Tuesday 31 August 2010

My Little Ramazan - Day Twenty

Mon 30th August 2010

Okay, so maybe that extra helping of dinner and supper was not justified last night. I seem to have forgotten the basic rule which Mustafa explained to me on Day One of Ramazan: Do not eat massive amounts of food all in one go simply because the sun has dipped down. Yes, you may feel you deserve it, yes you may be chomping at the bit for that sensation of taste to tickle your tongue once more, but your digestive system will simply not handle it. Plus, you’re missing the point of fasting.

So this morning I was dealing with the consequences. All my tummy parts were playing catch-up to cope with the outrageous amount of food I’d consumed and my head was thumping. Properly banging. I sat in the car in a sickly daze, waiting for Mustafa to finish some business at the kebab shop so we could go shopping. We were going to buy a few presents for Baran to give him at Bayram, the festival at the end of Ramazan. I had a list and everything.

But as I sat there, the sun slicing sharply across the windscreen, I spotted a big, fat hairy cat. I spotted it because it was crouching in the middle of the road and numerous cars had to keep slowing and dodging round it. What the heck was he doing? He had his head dropped close to the ground and his behind curved proudly in the air and he was looking, no staring, across the road. I followed his line of vision and saw the object of his desire. A seagull.

Now anyone who lives in or has even just been a visitor of Nairn, will know that the seagulls are not mere slips of a bird. They are monsters. The residents positively fear them. They are (and I am an animal lover remember) nasty, scratchy, swooping, grabbing, snatching, pooing, delinquent creatures who should have clocked up a million and one ASBOs by now. And this seagull, strutting along the wall in full view of our furry feline friend was certainly no exception.
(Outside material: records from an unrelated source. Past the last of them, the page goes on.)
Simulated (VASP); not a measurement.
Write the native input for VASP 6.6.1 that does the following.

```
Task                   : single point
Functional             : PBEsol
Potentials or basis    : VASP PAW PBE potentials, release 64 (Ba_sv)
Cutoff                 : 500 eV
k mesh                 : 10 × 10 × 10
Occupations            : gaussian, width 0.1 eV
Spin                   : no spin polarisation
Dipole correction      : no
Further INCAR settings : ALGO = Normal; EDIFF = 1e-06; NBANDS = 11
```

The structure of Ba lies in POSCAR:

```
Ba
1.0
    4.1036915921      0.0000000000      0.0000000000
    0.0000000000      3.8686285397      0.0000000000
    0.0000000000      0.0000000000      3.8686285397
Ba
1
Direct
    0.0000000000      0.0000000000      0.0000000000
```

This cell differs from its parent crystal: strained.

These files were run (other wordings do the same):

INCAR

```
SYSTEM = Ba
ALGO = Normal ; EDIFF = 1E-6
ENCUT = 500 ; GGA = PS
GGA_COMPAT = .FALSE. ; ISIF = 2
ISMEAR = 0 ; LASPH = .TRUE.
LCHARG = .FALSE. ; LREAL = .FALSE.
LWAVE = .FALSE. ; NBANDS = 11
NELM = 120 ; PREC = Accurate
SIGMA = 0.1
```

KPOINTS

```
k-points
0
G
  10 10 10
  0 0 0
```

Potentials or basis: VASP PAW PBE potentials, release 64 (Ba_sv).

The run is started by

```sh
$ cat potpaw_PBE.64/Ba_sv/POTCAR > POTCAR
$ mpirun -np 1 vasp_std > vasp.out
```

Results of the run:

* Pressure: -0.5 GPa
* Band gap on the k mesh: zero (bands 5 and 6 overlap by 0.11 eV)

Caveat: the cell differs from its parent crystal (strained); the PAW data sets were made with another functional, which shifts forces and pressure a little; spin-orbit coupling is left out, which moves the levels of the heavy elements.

And as I watched this stand-off, this sultry confrontation, it suddenly struck me that I am the cat. I am the cat! I spend all day every day crouching along the ground, my eyes on the prize, my behind in the air, getting ready to pounce and working out how and when to catch my food. What I am too stupid (I like to think I’m not fat and hairy as well) to see, is that this prize, this taunting feast, is way too big for me. If I am lucky enough to even get close to it, it will squawk, peck, flap and claw at me to within an inch of my life. It will end me. And flounce away as if nothing ever happened.

I’d like to tell you the cat and the seagull story ended well but, as I pulled away in the car, the cat was slinking along the edge of the wall and the last thing I saw in the wing mirror was a rapid flurry of fur and feathers. And Mustafa’s comment, “Stupid cat. He does this every day. He never remember seagull always win”, further reinforced my theory that I am the cat. This is day twenty, after all, and I still haven’t learned.